The UK Royal Air Force's fleet of British Aerospace Nimrod MR2 surveillance aircraft resumed operations last week after undergoing an urgent safety inspection following the 2 September loss of a 120 Sqn-operated platform in southern Afghanistan. One of the oldest Nimrods in the RAF inventory, XV230 was being operated from an undisclosed Middle Eastern state before the crash, which killed all 14 British personnel onboard.
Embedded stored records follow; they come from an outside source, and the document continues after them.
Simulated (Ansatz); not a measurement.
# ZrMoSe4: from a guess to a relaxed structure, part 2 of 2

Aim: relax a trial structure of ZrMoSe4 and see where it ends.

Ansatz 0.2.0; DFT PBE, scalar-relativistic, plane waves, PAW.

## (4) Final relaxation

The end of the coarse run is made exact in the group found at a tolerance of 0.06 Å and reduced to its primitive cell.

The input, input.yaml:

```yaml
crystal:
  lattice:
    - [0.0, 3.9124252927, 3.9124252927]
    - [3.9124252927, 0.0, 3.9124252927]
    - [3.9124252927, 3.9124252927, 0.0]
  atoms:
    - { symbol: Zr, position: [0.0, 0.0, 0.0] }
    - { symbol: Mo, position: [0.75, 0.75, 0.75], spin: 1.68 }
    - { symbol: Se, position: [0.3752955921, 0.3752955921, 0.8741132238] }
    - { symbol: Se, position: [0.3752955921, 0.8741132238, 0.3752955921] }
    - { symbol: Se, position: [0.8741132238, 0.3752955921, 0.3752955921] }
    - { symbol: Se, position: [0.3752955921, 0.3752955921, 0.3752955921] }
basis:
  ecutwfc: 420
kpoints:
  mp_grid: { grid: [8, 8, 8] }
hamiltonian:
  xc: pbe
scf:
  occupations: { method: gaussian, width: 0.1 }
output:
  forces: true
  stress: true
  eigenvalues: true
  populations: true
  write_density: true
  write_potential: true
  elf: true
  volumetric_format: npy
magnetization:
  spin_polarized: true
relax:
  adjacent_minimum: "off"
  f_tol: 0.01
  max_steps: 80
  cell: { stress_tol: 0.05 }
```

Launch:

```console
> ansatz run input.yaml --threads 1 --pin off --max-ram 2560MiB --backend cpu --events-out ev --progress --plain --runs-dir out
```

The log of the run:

The RAF says the aircraft was operating at medium- to high-level shortly after undergoing in-flight refuelling when its crew reported a technical fault which it believes to have been fire-related. The UK Ministry of Defence swiftly eliminated enemy action as having caused the aircraft to crash around 20km (12 miles) west of Kandahar airfield, attributing its loss to "a terrible accident". US Air Force General Atomics MQ-1 Predator unmanned air vehicles and Sikorsky HH-60 Pave Hawk combat search and rescue helicopters were deployed to protect the crash site.
Believed to have been using its wing-mounted electro-optical/infrared sensor to provide intelligence information to support a major NATO ground and air offensive near Kandahar, the Nimrod came down at around 11:00 local time in what the RAF has described as "reasonably good weather conditions". US Central Command says French air force Dassault Mirage 2000s, RAF BAE Systems Harrier GR7As and USAF Boeing B-1B bombers and Fairchild A-10 ground-attack aircraft were also involved in the operation.
The RAF declines to detail the nature of the post-crash inspection, but says its remaining Nimrod fleet passed scrutiny. Another forward-deployed MR2 conducted an operational mission on 3 September, while training activities are believed to have resumed from RAF Kinloss in Scotland on 6 September. The base houses the UK's frontline fleet of 16 Nimrod MR2s, which will be replaced by 12 BAE Nimrod MRA4s by March 2011.
An RAF source says the service was late last week awaiting initial information from a Board of Inquiry team, which was dispatched to survey the remote and dispersed crash site. The aircraft's data accident recording unit or other onboard communications equipment could assist with its investigation, which will take several months to complete.